David Lys, the incumbent East Hampton Town councilman running on the Democratic, Working Families and East Hampton Unity party lines to keep his seat, and Manny Vilar, his Republican and Conservative-endorsed challenger, both said this week they are feeling confident as Election Day approaches.

The East Hampton Town Board special election is to fill the final year of the four-year term vacated when former board member Peter Van Scoyoc was elected town supervisor in 2017.

“I feel that everything I’ve done, the way that I’ve gone about directing my campaign, is going to be fruitful,” Mr. Lys said. “I feel I’ve stayed above the fray, stayed to my platform, stayed positive and I think it will resonate with the voters of East Hampton.”

Mr. Lys, 42, of Springs, has said the town needs more affordable housing options and higher-paying jobs through “industries that don’t change the character of the community.” He said the needs of both seniors and youth need to be addressed more thoroughly; drinking and surface waters need protection; and coastal resiliency needs to be accounted for via zoning and planning.

He said while he supports renewable energy, he voted against Deepwater Wind’s South Fork Wind Farm because he felt it was an incomplete application. He said he believes the airport is an asset to the town but that it has been “commercialized to the point where it has become a health and safety hazard” not just in East Hampton but in surrounding communities as well. He also wants to beef up communications between the town, police and schools to increase safety and security.

“I’ve been participating out here for the last decade right now, either in other civic organizations or the Zoning Board of Appeals,” Mr. Lys said. “I’m not coming out here from the 30,000-foot-view, taking Albany views and trying to correct East Hampton. I’ve been boots-on-the-ground here, and it’s allowed me to get a lot of work done in a short amount of time, and I look forward to getting more done in the coming year.”

Mr. Vilar, 58, of Springs, said he feels there has been a “tremendous reception” to his message.

“Everybody understands the need to have a balanced town board,” he said. “You can’t have five people from one political party, regardless of whether they’re agreeing or not agreeing.”

He has said the town needs more transparency in its operations, calling for an agency similar to New York State’s Joint Commission on Ethics. He has said the town needs to do a review of its employee job classifications for the purpose of making sure they are paid a living wage, appropriately spending money and building longevity among staff. He has called for longer-term planning and creating a business plan, saying, “I find it hard to believe that East Hampton has no office of economic development, nor do they have a written economic plan in place. The trickle-down effect is that we end up with an economic policy that is based on zoning.” He said he will also push for a better emergency communications system, saying the current plans and equipment have been tied up in red tape.
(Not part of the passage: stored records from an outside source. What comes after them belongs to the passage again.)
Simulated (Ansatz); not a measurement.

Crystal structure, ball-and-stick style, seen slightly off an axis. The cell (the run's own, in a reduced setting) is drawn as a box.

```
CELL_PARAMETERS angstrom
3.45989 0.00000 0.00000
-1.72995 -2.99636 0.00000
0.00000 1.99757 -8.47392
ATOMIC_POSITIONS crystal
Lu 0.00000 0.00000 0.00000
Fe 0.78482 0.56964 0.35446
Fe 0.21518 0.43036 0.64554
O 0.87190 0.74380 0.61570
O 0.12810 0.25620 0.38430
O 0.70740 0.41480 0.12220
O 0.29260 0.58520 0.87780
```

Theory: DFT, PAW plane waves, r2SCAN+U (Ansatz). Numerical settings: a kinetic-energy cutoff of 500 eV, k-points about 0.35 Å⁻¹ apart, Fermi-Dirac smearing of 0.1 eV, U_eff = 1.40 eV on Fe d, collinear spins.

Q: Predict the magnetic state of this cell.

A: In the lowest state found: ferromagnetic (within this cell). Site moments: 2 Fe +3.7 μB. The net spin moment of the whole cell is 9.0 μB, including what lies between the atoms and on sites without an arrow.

“If they elect me, they’re going to get someone who has experience in emergency management, law enforcement, criminal prosecution, government finance, labor relations, legislative experience, a recognized expert at the labor relations board and is an actual, registered lobbyist,” Mr. Vilar said. “It is a world of experience, skill and training that you just cannot acquire from the school board, the zoning board, the planning board or even time on the town board.”